A function can take any number and type of input parameters and return any number and type of output results.
R ships a vast number of built-in functions.
R also allows a user to define a new function.
We will mostly use built-in functions.

R Basics

Functions, Arguments, and Parameters

library(tidyverse)

# The function `str_c()`, provided by `tidyverse`, concatenates characters.
str_c("Data", "Analytics")
str_c("Data", "Analytics", sep = "!")

We invoke a function by entering its name and a pair of opening and closing parentheses.
Much as a cooking recipe can accept ingredients, a function invocation can accept inputs called arguments.
We pass arguments sequentially inside the parentheses (, separated by commas).
A parameter is a name given to an expected function argument.
A default argument is a fallback value that R passes to a parameter if the function invocation does not explicitly provide one.

R Basics

Arithmetic Operations and Mathematical Functions

Algebra
Math functions

( 3 + 4 )^2
3 + 4^2
3 + 2 * 4^2
3 + 2 * 4 + 2
(3 + 2) * (4 + 2)

All of the basic operators with parentheses we see in mathematics are available to use.
R can be used for a wide range of mathematical calculations.

5 * abs(-3)
sqrt(17) / 2
exp(3)
log(3)
log(exp(3))
exp(log(3))

R has many built-in mathematical functions that facilitate calculations and data analysis.
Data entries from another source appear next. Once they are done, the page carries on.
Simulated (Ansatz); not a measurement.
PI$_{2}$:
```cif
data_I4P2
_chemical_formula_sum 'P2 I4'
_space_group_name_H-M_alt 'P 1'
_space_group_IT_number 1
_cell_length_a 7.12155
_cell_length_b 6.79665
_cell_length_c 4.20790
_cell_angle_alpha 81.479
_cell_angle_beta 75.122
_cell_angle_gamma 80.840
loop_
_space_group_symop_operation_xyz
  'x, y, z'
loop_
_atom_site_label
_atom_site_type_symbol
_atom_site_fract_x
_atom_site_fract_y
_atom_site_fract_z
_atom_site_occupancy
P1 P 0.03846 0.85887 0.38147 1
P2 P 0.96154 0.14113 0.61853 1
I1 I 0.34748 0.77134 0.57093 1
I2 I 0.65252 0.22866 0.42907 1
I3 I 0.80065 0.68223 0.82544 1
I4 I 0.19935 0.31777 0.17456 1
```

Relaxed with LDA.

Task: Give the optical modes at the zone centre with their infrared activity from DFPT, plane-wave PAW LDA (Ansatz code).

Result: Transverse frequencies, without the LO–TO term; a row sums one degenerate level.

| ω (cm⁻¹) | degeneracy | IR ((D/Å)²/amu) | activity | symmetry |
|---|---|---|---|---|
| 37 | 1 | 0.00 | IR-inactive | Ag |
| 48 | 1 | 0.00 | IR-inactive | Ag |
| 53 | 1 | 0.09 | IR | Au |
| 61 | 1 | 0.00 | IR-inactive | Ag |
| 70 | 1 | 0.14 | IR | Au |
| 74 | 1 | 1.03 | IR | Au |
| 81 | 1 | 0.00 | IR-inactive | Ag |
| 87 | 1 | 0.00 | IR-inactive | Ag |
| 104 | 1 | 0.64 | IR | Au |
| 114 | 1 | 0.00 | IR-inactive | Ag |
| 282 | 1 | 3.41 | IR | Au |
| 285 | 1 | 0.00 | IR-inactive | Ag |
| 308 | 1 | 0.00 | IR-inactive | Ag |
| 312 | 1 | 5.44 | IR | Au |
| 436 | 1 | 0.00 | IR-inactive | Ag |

abs(x): the absolute value \(|x|\)
sqrt(x): the square root \(\sqrt{x}\)
exp(x): the exponential value \(e^x\), where \(e = 2.718...\)
log(x): the natural logarithm \(\log_{e}(x)\), or simply \(\log(x)\)

R Basics

Vectorized Operations

a <- c(1, 2, 3, 4, 5)
b <- c(5, 4, 3, 2, 1)

a + b
a - b
a * b
a / b
sqrt(a)

Vectorized operations mean applying a function to every element of a vector without explicitly writing a loop.
- This is possible because most functions in R are vectorized, meaning they are designed to operate on vectors element-wise.
- Vectorized operations are a powerful feature of R, enabling efficient and concise code for data analysis and manipulation.

Descriptive Statistics

Descriptive statistics condense data into manageable summaries, making it easier to understand key characteristics of the data.
- They help reveal patterns, trends, and relationships within the data that might not be immediately apparent from raw numbers.

Descriptive Statistics

Data quality assessment:
- Descriptive statistics can highlight potential issues in data quality, such as outliers or unexpected distributions, prompting further investigation.
Foundation for further analysis:
- Descriptive statistics often serve as a starting point for more advanced statistical analyses and predictive modeling.
Data visualization enhancement:
- Descriptive statistics often form the basis for effective data visualizations, making complex data more accessible and understandable.

Descriptive Statistics

Measures of Central Tendency

Measures of centrality are used to describe the central or typical value in a given vector.
- They represent the “center” or most representative value of a data set.
To describe this centrality, several statistical measures are commonly used:
- Mean: The arithmetic average of all values in the data set.
- Median: The middle value when the data set is ordered from least to greatest.
- Mode: The most frequently occurring value in the data set.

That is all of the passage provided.